Thank you for sending me a review copy of Jeremy Colangelo’s debut short fiction collection, Beneath the Statue. I read it, I enjoyed it and I would be delighted to review it, only you see there is one small problem: I cannot.

Granted, from your perspective, that is perhaps more than a small problem. Actually, reflecting on it further, it is probably a significant problem. Maybe that is still an underestimation. Allow me to retire for a few minutes to consider the true scope of this conundrum.

All right, I am returned and, having thought about the situation in detail for several minutes while staring melancholically out the window — during which time a little amber fox dashed through my yard to take shelter beneath my neighbour’s ornamental stone fountain — I have come to the conclusion that it would, in fact, be appropriate to call this problem colossal. Monumental, even.

Regardless, there is absolutely nothing for it. I cannot write the review because I do not possess the necessary talent to write the review. I am, as you know, capable of writing reviews in general. I have written several. And while it might be a stretch to call them tremendous they have undoubtedly been acceptable. If I am being honest, it was rather a shock to me (as I am sure it is to you as well) to find that I am unable to write the review.

Firstly, I expect you will want to know why I cannot write the review. That is a simple question to answer: the book is too good. Anything I have to say about the book will make me sound like an oily toadeater. Unctuous, obsequious, sycophantic. What does it matter if I am earnest in my praise? A critic must be capable of criticism and if they are not then they should not be trusted. Do not trust me. Take back this book and find someone who can assess it with a clear head.

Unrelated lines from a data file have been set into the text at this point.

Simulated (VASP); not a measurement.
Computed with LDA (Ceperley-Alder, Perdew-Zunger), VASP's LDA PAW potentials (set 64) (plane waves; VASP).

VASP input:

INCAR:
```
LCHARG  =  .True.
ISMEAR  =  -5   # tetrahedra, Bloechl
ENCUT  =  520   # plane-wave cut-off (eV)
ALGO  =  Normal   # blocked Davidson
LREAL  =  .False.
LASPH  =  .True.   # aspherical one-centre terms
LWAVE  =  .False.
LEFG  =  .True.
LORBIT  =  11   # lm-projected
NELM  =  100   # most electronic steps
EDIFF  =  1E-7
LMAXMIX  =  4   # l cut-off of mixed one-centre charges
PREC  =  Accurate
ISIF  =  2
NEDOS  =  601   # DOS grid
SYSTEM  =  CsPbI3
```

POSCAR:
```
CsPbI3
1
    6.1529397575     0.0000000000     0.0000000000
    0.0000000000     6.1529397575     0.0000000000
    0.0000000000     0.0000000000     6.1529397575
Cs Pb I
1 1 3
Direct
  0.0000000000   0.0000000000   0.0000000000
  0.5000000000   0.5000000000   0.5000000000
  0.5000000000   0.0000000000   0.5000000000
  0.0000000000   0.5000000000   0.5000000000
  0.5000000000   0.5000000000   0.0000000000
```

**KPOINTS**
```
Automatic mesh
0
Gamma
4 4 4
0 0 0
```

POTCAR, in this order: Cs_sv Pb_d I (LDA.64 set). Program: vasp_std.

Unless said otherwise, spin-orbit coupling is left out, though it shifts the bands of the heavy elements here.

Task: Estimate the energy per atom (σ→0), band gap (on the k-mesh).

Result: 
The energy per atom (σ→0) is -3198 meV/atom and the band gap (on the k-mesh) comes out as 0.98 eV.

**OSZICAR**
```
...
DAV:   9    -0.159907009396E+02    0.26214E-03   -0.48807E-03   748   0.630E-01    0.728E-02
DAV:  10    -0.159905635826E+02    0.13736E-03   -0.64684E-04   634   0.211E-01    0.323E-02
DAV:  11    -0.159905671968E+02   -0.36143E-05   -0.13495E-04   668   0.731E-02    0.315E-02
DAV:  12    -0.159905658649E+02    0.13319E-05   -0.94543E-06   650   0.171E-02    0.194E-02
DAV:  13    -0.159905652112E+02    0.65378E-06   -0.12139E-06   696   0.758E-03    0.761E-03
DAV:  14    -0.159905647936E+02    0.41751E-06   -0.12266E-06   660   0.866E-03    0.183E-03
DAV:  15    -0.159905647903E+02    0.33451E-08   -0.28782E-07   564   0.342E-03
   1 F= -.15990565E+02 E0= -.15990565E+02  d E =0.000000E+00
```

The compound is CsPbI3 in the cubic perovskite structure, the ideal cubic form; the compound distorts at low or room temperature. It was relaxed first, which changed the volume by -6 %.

Secondly, then, you probably want to know how I came to realize that I was inadequate to the task of this review. The short answer is that it dawned upon me, slow and sure, the morning sun rising incrementally higher with every page I turned until there was no denying the glaring fact. The long answer (the one you are really after, surely), will require us to begin at the beginning.

The Forever Pit

In this first story, we meet Alfred, a luckless sanitation engineer who has happened to fall into a very large, possibly infinitely large, hole. With a title such as this, one expects that the tale will go on for a great deal longer than three pages, though it is to Colangelo’s credit that it stops suddenly, for by crafting it thus he achieves two rapid successes: 1) he subverts our expectations and delivers and an ironic surprise; and, 2) he pithily and definitively weighs in on a long-standing cosmic question — is the universe infinite? — with an answer that resounds as decisively as a body hitting the ground from a great height. 

Once Again

With all of the repetition (or, as Stein would say, insistence) that this title implies (and none of the redundancy that it might), this story unfolds, a dreamy and coiling parable about the totalizing reach of carcerality. You could spend hours reading the more than 400 pages that constitute Joseph Heller’s satirical literary classic Catch-22 in order to understand the novel’s eponymous conceit, or you could just read Colangelo’s brief telling of Prisoner Six’s earnest efforts to escape an impossible prison whilst resisting imminent fatalism.

Unconditional Love

By some enchantment that I cannot understand, and of which I am therefore deeply suspicious, Colangelo manages to make his ‘realist’ stories even stranger than his speculative stories. As a brief aside, I should note that I am not, in calling this story ‘realist,’ attempting to condemn it as an instance of a rightfully passé genre; rather, I mean only to draw attention to the fact that the events of this story could possibly, even plausibly occur on the very Earth that you and I inhabit. What makes this realist story strange, I think, is Colangelo’s otherwordly patience for his characters — here, two harried parents and their hapless child — who, on a short road trip, prove themselves to be detestable in the most ordinary, and therefore most vexing, ways. (The parents, that is; the child is quite innocent.) Yet Colangelo is a writer who, somehow, despite having an incisively critical eye for his characters’ small faults and hypocrisies, and a full awareness of their maddening banality, is ultimately charmed by them. And, at a certain point, the reader begins to be charmed by them as well.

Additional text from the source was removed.